Oversight needed on excessive executive pay

  • By Michelle Singletary
  • Friday, December 19, 2008 4:13pm
  • Business

When the chief executives of General Motors and Ford announced that they would take just $1 a year in salary if Congress bailed their companies out, I rolled my eyes. Not for a moment did that gesture make me feel better about the possibility of the automakers receiving welfare.

Who in their right mind thinks a chief executive earning a $1 a year is actually making a sacrifice?

Nobody.

Last year the chief executives of at least 32 firms took the symbolic salary of $1 a year, according to Equilar Inc., an executive compensation research firm.

We regular wage earners know darn well these guys will get stock options, benefits and perks that far exceed what most of us will earn in our lifetimes.

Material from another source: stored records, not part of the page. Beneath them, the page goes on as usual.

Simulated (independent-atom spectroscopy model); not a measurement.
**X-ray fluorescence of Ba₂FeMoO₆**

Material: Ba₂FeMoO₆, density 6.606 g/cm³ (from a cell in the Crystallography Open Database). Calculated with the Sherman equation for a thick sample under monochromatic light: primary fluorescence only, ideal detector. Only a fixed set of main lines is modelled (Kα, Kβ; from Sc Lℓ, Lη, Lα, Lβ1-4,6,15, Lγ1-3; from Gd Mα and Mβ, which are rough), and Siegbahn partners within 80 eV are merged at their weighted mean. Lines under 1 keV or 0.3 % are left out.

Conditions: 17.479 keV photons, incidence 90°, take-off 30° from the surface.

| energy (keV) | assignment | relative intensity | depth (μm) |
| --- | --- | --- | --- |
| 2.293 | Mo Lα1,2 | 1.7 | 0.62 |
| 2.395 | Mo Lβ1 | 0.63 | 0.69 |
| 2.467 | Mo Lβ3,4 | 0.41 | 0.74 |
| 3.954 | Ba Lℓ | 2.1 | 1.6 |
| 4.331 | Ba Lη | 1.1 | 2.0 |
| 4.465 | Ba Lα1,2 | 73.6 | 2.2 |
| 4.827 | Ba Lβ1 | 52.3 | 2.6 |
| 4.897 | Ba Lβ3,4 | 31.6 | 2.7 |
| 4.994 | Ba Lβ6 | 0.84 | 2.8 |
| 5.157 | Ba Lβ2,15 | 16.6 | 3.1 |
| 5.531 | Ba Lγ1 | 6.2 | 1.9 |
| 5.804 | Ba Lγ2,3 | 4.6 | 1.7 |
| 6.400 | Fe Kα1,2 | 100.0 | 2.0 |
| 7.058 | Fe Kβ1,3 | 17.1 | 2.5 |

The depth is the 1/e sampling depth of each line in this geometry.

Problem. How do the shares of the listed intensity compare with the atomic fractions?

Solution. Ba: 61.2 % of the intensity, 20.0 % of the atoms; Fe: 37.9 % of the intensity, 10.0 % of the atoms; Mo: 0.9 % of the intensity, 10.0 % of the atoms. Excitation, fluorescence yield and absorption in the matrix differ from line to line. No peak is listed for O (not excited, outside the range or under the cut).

From 2006 to 2007, the median value of total stock holdings and accumulated retirement benefits for Fortune 500 chief executives increased 6.1 percent to $56.7 million from $53.4 million, Equilar found. These amounts include pension benefits, deferred compensation, outstanding stock option awards, unvested stock awards, and shares owned outright.

The issue of executive compensation has again become a hot-button issue as company after company continues to tank, taking the economy along with them. On a gut level, it just feels so morally wrong for executives to earn millions while shareholders and employees are suffering so badly.

Ideally, executive compensation should be set by the marketplace and not by government. Pay for performance is what we all expect on our jobs.

The harder you work or the more value you bring to your company, the more you deserve to be compensated.

That’s the ideal way to pay people. But we know that chief executives, at least those running major corporations, are different. There’s so much more at stake when they fail to do their jobs properly. Just look at the American auto industry. The executives who ran Chrysler, Ford and GM off the road are still getting compensated handsomely while begging for a bailout. Even if their companies go broke, the bigwigs will still get millions in compensation despite their mistakes.

But there’s some good that could be had from the current crisis in corporate America. When someone is pleading for a handout, you can get something in exchange for rescuing them. It would be idiotic if Congress didn’t take advantage of this crisis and find a way to better control the way chief executives and their immediate underlings are compensated.

If we now have an economy in which we can’t allow certain industries or companies to fail, then we need better governance over executive compensation. We need to place some checks and balances so that top executives aren’t allowed to run firms into the ground while enjoying outrageous pay packages no matter how their companies perform.

Perhaps one way is to focus more on the boards that approve executive pay. Let’s hold accountable the people responsible for granting the monstrous stock options, bonuses, golden parachutes and benefits.

Last year, companies in the S&P 500 index spent an average of more than $2 million on board compensation, according to preliminary findings of a director pay survey by the Corporate Library, an independent research firm. The median total compensation for individual directors of S&P 500 companies was just under $200,000.

Despite the economic downturn and a yearlong recession, the pay for directors has gone up. The median increase in total board compensation was nearly 11 percent. The median increase in compensation for individual directors was almost 12 percent. This is the third year of double-digit increases for directors and boards.

Is it no wonder that executive pay is so high? The people determining how much executives will get are lapping up the money too.

A board of directors ought to be examining executive compensation in the name of good governance. The buck has to stop with the directors because, let’s be honest, they will never give up the responsibility to approve executive pay to stockholders and probably shouldn’t.

I favor the trend of companies and boards taking pay cuts and eliminating bonuses when corporate performance stumbles. For example, Western Digital is reducing the salaries of its chief executive and top executives between 15 percent and 33 percent. The company also said in its filings with the Securities and Exchange Commission that it was reducing non-employee director retainers and committee fees by 15 percent for 2009.

“The rate at which companies are reducing executive salaries is certainly accelerating, and in many cases, executives are acting ahead of their boards by voluntarily taking pay cuts,” said Alexander Cwirko-Godycki, research manager at Equilar.

But that’s the problem: We can’t always rely on this volunteer effort.

There has to be accountability and it’s got to start with the compensation committees of these large firms. They have to have an overarching value system that recognizes that their decisions have rippling effects on our entire economy. And if they can’t get it right, we need to make them.